As a shy kid growing up, Tom Smith’s mother recommended he take an acting class in junior high to help get out of his shell. From there, everything changed.
“I had one of those teachers people talk about — a theatre teacher who made that class so amazing and wonderful and inspirational that it completely changed the course of my life,” said Tom Smith, the new artistic director of theatre at Pacific Lutheran University. “She saw something in me that I didn’t see myself. She was amazing and got me started on a lifelong passion for theatre.”
Smith joined PLU this fall after 16 years at New Mexico State University, including six as the theatre department head. He brings extensive experience in directing, improvisation, theatre management and playwriting.
Smith is ready for new challenges and hopes his background can further community involvement and program growth at PLU.
Coming from a large state university he’s excited for closer student interactions, smaller class sizes and the opportunity to work with highly motivated students.
“I believe there are things we can do artistically to supplement the fantastic theatre that is already going on in Tacoma and Lakewood,” he said. “I want to discover ways we can better connect the theater program to the community it is serving.”
Smith has three immediate goals: spend time with students, alumni and community members to find out what types of theatre interest them; examine the current curriculum to ensure it best prepares students for the profession; and grow the size of the program.
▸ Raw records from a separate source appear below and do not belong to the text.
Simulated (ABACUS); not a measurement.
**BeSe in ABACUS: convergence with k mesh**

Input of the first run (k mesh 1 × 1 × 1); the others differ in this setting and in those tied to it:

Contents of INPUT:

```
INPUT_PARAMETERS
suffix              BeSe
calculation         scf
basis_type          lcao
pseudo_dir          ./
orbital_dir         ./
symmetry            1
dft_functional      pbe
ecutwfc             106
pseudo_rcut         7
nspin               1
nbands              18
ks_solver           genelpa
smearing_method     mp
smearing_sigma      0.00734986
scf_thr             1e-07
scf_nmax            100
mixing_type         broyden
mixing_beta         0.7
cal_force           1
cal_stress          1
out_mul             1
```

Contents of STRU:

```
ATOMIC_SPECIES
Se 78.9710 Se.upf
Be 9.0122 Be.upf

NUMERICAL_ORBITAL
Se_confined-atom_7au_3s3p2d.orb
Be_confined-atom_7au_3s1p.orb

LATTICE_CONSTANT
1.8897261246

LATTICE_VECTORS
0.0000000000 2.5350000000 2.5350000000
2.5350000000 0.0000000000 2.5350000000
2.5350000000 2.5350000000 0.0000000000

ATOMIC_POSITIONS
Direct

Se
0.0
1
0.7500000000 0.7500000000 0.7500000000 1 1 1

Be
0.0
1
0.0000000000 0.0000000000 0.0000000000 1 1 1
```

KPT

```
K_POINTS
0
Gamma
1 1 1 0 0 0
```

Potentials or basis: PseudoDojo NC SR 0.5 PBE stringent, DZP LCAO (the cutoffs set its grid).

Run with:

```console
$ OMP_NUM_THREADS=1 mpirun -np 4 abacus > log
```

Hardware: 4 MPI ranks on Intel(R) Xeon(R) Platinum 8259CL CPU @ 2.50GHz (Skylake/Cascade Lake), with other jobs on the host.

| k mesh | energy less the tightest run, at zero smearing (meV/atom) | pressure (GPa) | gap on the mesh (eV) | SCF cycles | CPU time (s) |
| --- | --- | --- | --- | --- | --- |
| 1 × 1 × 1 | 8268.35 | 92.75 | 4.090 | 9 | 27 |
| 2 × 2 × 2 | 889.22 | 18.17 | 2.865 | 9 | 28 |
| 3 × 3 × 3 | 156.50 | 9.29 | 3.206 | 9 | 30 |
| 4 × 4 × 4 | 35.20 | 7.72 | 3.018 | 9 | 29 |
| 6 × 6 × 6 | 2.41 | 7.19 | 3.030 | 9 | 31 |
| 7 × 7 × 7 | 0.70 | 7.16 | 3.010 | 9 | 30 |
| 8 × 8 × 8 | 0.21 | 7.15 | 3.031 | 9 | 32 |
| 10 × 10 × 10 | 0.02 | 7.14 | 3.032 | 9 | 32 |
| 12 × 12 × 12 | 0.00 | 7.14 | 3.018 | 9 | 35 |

“I hope to better showcase the amazing work that’s being done at PLU, especially the student-driven work. I also want to build an audience that reflects the great quality of productions we do,” Smith explained. “It’s also important to me to highlight the aspects that are unique to our program — our connection to the community, our artistic perspective and the talents of our amazing faculty.”
Smith had always wanted to teach. It is in his blood: his grandmother, father and sister are all teachers.
Since his mother’s recommendation in junior high, Smith has never looked back. He participated in theatre in high school and his undergraduate years at Whitman College, where he graduated with a bachelor’s in dramatic arts and secondary education certification. He spent time attending and leading improvisation workshops and started his own improv troupe in college.
“I acted a lot in my first few years of college because that was all I had known. In high school, you acted. You didn’t design or direct,” Smith recalled. “When I realized I was overly-opinionated about acting — that I felt like I had ideas how other actors should be doing their roles — it became apparent to me that I should explore directing.”
He went straight to graduate school and earned his Master of Fine Arts in Directing from University of Missouri-Kansas City. After, he became a freelance director and traveled the country directing shows for nearly five years. In addition to directing, he also began an accomplished career in playwriting. His work as a playwright includes productions in 16 countries.
While working and directing for Creede Repertory Theatre, a summer theatre in Colorado, he found himself working with playwrights to edit big, complicated scripts to fit the needs of touring productions.
“Eventually, I told the artistic director that it would be easier to just write a script ourselves and he told me to do it,” Smith said. “I did, and that play was produced the following summer. It’s what really launched my playwriting career.”
Each summer after that, he wrote for more touring productions, and eventually realized he liked writing plays — not just for Creede Rep, but for other theatres as well. Like many playwrights, he’s best known for a handful of plays. His best-seller is a farce called Drinking Habits, about a group of nuns secretly making and selling wine. It’s been produced in more than a dozen countries and has been translated into five languages. His work has been performed in large U.S. cities such as Seattle, Kansas City, San Francisco and Chicago, as well as in Australia, Belgium, Canada, Germany, Ireland, Latvia, Holland, New Zealand, Romania, Sweden, Switzerland and the United Kingdom.
“It’s amazing to think that people in Latvia or Ireland or Australia are performing a play I wrote in a small coffee shop in the middle of New Mexico more than ten years ago,” Smith said.
After graduate school, he freelanced as a director for a few years, and eventually was hired to direct at New Mexico State University.
He served as head of the theatre department and achieved the rank of full professor. He was also awarded a Regents’ Professorship, which is the highest honor given to faculty.
This spring at PLU, Smith will make his PLU directing premiere with “Moon Over Buffalo” by Ken Ludwig in Eastvold Auditorium. The production will run May 11*, 12, 13, 19, 20 at 7:30 p.m. and May 21 at 2 p.m.